I’m going to be out of town for the next week without any opportunity to post, but I hope to follow-up with a four-part discussion on Romans 12:1-2. In the meantime, Mueller will be sure to keep you company. Since my time is limited, I thought I would post a quote from John Owen that God used to convict my heart. I hope that you will find it equally stimulating.
Confessional and Functional Theology:
One of the major problems that I see in the Evangelical church today, and even in my own life at times, is a chasm between confessional and functional theology. What I mean is simply this, what we say we believe does not always dictate what we actually do. Our profession does not match our practice, even though it ought to guide it. This is true not only of personal habits, but of ministry methods as well. Instead, our behavior often evidences pragmatism (“whatever works best”) in the place of living out genuine biblical convictions in the church and in our personal lives. The answer, according to Owen, is intimate communion with God as the doctrines of the gospel penetrate our minds and grab hold of our hearts. Then, the overflow of our lives will be careful obedience to and delight in the person and truths of God.

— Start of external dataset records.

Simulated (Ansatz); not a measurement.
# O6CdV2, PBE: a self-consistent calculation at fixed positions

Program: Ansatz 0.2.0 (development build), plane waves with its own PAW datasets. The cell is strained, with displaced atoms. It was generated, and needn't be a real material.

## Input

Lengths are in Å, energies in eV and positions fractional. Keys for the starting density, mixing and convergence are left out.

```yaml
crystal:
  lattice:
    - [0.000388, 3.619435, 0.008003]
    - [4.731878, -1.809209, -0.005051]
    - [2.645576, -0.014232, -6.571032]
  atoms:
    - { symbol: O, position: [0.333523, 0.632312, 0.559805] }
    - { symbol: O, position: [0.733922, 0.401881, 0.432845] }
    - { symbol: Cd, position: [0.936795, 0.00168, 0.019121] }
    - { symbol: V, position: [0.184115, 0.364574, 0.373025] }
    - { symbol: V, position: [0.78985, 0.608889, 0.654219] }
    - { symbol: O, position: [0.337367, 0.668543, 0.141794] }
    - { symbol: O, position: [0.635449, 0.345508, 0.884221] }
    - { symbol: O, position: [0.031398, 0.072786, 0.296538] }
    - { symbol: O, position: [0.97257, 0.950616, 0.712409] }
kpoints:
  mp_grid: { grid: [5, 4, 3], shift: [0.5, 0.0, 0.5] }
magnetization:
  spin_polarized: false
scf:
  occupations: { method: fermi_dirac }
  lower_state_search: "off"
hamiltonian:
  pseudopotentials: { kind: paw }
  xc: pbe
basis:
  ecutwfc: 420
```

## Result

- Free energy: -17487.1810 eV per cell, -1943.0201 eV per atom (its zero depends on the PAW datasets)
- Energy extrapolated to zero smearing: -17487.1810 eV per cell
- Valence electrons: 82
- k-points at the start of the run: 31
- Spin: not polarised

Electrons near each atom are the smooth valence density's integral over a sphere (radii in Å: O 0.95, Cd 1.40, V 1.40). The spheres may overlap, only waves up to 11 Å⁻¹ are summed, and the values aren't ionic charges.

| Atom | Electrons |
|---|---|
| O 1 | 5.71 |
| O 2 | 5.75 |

John Owen: “When the heart is cast indeed into the mold of the doctrine that the mind embraces;… when not only the sense of the words is in our heads, but the sense of these things abides in our hearts; when we have communion with God in the doctrine we contend for,–then we shall be garrisoned by the grace of God, against all the assaults of men… Let us, then, not think that we are anything the better for our conviction of the truths of the great doctrines of the gospel… unless we find the power of the truths abiding in our own hearts and have a continual experience of their necessity and excellency in our standing before God and our communion with him.”
Have you considered in what ways do your profession and practice fail to line up? Is your faith merely confessional or is it also functional? These are painful, but necessary questions.